Dear friends, welcome to this week’s tip! As much as our users love their job, we know they’re often frustrated because they’ve been given some video frames and asked to extract the impossible from them. You’re not alone, it happens everywhere, also thanks to the non-sense enhancement scenes advertised by movies and TV series. The bad news: this tip is not about solving the impossible. The good news: it’s about what you can do with Amped Replay to turn your “NO WAY, SIR!” to something clear and credible, that even the most tech-agnostic person can get. Keep reading to find out!

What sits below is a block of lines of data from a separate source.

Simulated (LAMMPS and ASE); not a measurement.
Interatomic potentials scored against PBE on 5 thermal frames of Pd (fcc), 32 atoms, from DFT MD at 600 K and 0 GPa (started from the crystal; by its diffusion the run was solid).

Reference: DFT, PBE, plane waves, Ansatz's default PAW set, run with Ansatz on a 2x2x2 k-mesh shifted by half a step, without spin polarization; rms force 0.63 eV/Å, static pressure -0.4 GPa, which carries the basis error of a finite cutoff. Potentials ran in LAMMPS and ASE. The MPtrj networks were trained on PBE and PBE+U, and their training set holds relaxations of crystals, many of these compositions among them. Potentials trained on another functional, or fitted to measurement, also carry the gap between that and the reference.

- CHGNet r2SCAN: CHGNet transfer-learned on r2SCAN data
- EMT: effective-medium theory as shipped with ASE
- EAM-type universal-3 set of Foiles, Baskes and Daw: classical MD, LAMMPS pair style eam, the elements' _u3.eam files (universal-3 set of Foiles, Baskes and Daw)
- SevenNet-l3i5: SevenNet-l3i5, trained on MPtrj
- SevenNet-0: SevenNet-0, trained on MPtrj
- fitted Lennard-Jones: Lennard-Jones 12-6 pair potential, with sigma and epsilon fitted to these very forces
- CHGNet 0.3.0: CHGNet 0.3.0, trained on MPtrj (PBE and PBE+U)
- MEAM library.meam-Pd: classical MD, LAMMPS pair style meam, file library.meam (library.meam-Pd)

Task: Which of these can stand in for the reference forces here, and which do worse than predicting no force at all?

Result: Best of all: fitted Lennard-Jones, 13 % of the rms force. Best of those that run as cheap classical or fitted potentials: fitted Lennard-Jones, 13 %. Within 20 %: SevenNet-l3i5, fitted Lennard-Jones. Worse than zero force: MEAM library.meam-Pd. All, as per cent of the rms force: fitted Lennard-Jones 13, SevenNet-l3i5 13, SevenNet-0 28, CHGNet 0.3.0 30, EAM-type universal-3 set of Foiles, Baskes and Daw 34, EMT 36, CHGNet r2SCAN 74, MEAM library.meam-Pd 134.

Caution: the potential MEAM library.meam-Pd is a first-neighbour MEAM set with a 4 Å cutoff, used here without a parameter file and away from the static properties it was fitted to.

So, this is the scenario we’re dealing with today: your local police unit is looking for a missing person. Your boss forwards you this image received from a citizen, asking: “I need you NOW, we may have a picture of the missing guy! I’m sending it to you, it’s a good resolution one! Tell me if we can get a positive ID.” As you move to your workstation equipped with Amped Replay, you already feel it won’t be as easy as it seemed to your boss. When the file arrives (a 4.5MB jpeg), you fire up Replay and load it. Yes, the image is a “good resolution one” (2560 x 1920), but… where’s the guy? Oh, he’s there!

Just scrolling with the mouse (or clicking “CTRL” and “+” on the keyboard) we can get a better assessment of the situation. Notice that the Amped Replay viewer will not interpolate pixels (as opposed to common image viewers) but simply “enlarge pixels” so that you can actually look at the available information.

The subject’s face is 4-5 pixels high, and mostly facing the other direction! What do you do now? Calling the boss saying “Are you crazy?” would be proper but not appropriate, we need to find a better way to calmly explain that no software will ever be able to achieve what they’ve asked. If we just send the screenshot above, it’s not even clear that we’re dealing with the same image. This is a case where some of Amped Replay’s annotation tools will come handy.

Using the Magnify tool, with the zoom slider boosted at its maximum value, we can simultaneously keep showing most of the image while exalting the subject at its original resolution.

This is indeed the reason why Amped developers decided not to use interpolation when zooming with the Magnify tool: being an annotation tool, its purpose is not to enhance poor resolution regions (you have the Resize tool under the Enhance tab for that). No, the Magnify tool is made for showing what you’ve got after your whole processing. In our case, there was no need for any enhancement tool, because no filter could (nor should) invent information that is not in the original frame.

Still using Amped Replay, we can add some more information that will help our boss understand there’s no chance to get a face identification with those pixels.

We borrowed the standard face height from this nice sheet. We could complement this annotated image saying that Axis (one of the main IP surveillance camera manufacturers) recommends a minimum of 40 pixels across the face to identify a person (which roughly means 2.5 pixel/cm resolution, which is more than 10 times the resolution we have in our image).

Will all of this make your boss happy? Apparently not, if you think they wanted an enhanced face. But if you think twice, they wanted more than that: they wanted information they could trust in to take further actions. So if you realize the needed information is blatantly absent, the best answer you can give them is: “It just can’t be done with Amped Replay, nor with any other tool on Earth (not even Amped FIVE!)”. Instead, if you’re still unsure whether something could be done with more powerful tools, forward the case to your reference unit equipped with Amped FIVE. In both cases, as long as you’re able to motivate your answer, your boss should be happy with the work you did.